Sr4Os3O12- A Layered Osmate (V,VI) that is Magnetic close to Room Temperature

TL;DR

This study reports on Sr4Os3O12, a layered osmate that exhibits near-room-temperature magnetism, semiconducting behavior, and complex structural and electronic properties influenced by strong spin-orbit coupling and lattice dynamics.

Contribution

The paper presents the synthesis, detailed structural analysis, and magnetic and electronic characterization of Sr4Os3O12, revealing its unique layered structure and magnetic properties close to room temperature.

Findings

Sr4Os3O12 is attracted to magnets at 295 K but loses magnetism when heated or cooled.

It is a small band gap semiconductor with about 0.26 eV at room temperature.
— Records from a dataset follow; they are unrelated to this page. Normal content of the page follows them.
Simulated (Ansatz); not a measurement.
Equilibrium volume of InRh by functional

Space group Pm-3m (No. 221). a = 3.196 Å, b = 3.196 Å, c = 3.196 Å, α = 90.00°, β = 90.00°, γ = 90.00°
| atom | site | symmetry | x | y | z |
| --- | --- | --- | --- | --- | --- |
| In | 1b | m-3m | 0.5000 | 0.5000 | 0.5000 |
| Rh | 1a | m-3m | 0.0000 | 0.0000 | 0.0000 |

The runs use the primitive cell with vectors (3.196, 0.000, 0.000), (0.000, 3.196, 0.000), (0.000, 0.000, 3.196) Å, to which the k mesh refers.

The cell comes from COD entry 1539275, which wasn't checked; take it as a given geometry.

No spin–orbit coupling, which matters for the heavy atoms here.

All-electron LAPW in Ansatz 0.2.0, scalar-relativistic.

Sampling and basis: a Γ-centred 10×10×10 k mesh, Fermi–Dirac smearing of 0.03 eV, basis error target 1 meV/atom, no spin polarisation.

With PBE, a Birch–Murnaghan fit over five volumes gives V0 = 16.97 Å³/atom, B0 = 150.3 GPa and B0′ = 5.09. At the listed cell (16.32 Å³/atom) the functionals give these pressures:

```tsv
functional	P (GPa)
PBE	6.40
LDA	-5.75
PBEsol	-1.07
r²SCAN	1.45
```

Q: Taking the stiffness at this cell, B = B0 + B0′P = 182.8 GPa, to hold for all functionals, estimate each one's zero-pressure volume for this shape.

The compound exhibits a rhombohedral structure with layered blocks and complex lattice dynamics.

Abstract

Black crystals of the mixed-valence osmate(V,VI) Sr4Os3O12 were grown via a gas phase reaction in an evacuated silica tube. The material is attracted to a permanent magnet at room temperature (295 K) but loses this property when heated or cooled. In this temperature interval, soft magnetic behavior with vanishing coercivity is observed, but the saturation magnetization is only 0.05 MuB per formula unit. Resistivity measurements show that Sr4Os3O12 is a semiconductor with a small band gap of about 0.26 eV at room temperature. X-ray diffraction on a single-crystal revealed a rhombohedral structure with the space group R-3m and lattice parameters ar = 554.64(2) pm and cr = 2700.1(1) pm at 300(1) K. The compound crystallizes in the La4Ti3O12 structure type and is isostructural to Sr4CoRe2O12. The structure is a rhombohedral stack of layered blocks, each of which can be considered as a section of three layers of the cubic perovskite structure cut perpendicular to one of its threefold axes. The Os-O-Os bond angle of about 175{/deg} favors superexchange that leads to antiferromagnetic coupling between the osmium atoms with 5d3 and 5d2 configurations. Sr4Os3O12 exhibits strong lattice dynamics. One aspect is the antiferro-rotative lattice modes of the corner-sharing [OsO6] octahedra, which freeze upon cooling. At 100 K, an ordered, yet twinned triclinic superstructure is formed. Strong spin-orbit coupling and other effects cause deformations of the [OsO6] octahedra that differ significantly at 300 K and 100 K, suggesting a change in the electronic configuration. Competing ground states could also explain the temperature dependent band gap and the magnetic fluctuations manifested in the magnetization peak at room temperature.